Let’s hope Barbados Tourism Marketing does a good job with the Internet

Adrian Loveridge - tourism expert, hotel owner

Adrian Loveridge – tourism expert, hotel owner

Trawling through the Internet when it has been available this last week, I have been almost overwhelmed by the sheer number of beautifully presented and creative local world class websites, clearly built by what appear to be mostly small Barbadian entrepreneurs. Often with stunning images both in still and video format, the websites are frequently highlighted by outstanding graphics.

To me it raises the question why any private or public sector entities feel the need to venture overseas for this expertise, which is plainly available on our doorstep.
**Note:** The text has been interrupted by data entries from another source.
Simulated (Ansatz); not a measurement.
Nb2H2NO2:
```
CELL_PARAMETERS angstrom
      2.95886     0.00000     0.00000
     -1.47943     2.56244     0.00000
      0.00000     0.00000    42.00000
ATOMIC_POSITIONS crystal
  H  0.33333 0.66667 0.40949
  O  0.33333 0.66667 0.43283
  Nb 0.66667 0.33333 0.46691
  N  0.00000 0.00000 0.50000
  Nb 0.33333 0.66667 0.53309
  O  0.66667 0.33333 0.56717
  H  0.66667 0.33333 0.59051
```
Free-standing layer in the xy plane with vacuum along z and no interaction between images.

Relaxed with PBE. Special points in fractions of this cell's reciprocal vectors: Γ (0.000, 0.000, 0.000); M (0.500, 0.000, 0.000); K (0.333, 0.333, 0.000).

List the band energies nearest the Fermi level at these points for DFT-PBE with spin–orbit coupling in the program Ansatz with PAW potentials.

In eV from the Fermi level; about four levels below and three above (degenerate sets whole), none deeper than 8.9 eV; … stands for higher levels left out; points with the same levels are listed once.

Follow this to a logical conclusion and it is an absolute wonder why so many websites, especially in tourism, look sad, neglected, out-of date and lack the dynamic attraction that is a prerequisite these days to compete on a global stage.

The quality and resolution of images are especially critical. Thirty plus years ago, as a tour operator, I recall spending hours and sometimes days with renowned photographers attempting to capture the ‘right’ picture that would dominate the front cover of a holiday brochure. These would be placed on the shelves in thousands of travel agents throughout the UK.  

The exact placement in a prominent position at eye level was absolutely vital to ensure maximum pick-up and would directly influence the eventual level of bookings. Thankfully, three decades on, the Internet and Social Media have almost eliminated what usually ended up as tons of waste paper, however the importance of quality images remain, in whichever format.

I remember asking a senior Thomson official at the time, what the brochure collection to booking ratio was and he responded, 50 to 1.

So how do we bring this abundance of locally available creative talent together with the ‘managers’ to elevate these many less than impressive websites?

An improved web presence also has a direct correlation to revenue generated and profits in tourism. The larger percentage of direct bookings attracted at rack rates obviously mean higher profits, some of which it is logical, should be used to enhance your position in the marketplace.

Our ‘tech’ expert recently reported that there has been an increasing use of mobile devices (phones and tablets) to research and book travel and this is highlighted by the leading private sector destination site, Barbados.org where 48 per cent of users are currently using a mobile device to gain access. She also points out that if managers had a more quantitative view of the value of their website they would invest more in improving, maintaining and promoting them.

Tools like Google Analytics, which is free for most businesses where it is possible to do so, down to a transaction (booking) level. Add that it is just as important to understand and target your customer base, by geography, browsing habits, way of accessing the site, etc.

My sincere hope is under the new Barbados Tourism Marketing Inc. that all these objectives will become everyday common practice and our policymakers draw on this incredible fountain of available talent and ability, who are clearly not being fully utilised at this time.


Filed under Barbados, Barbados Tourism

9 responses to “Let’s hope Barbados Tourism Marketing does a good job with the Internet



  2. Cookie

    and the fact that local hotel, restaurants and attractions to do respond to emails from inquiring potential visitors. How hard is it to have someone check email once a day!!! Wake up Barbados! this isn’t 1970.

  3. Anonymous

    If the BTA paid for photographs/artists/creatives rather than expecting freebies all the time, giving you the ‘you should be proud to represent your country’ line, they may get more help, being proud doesn’t pay the bills.

  4. D Oracle.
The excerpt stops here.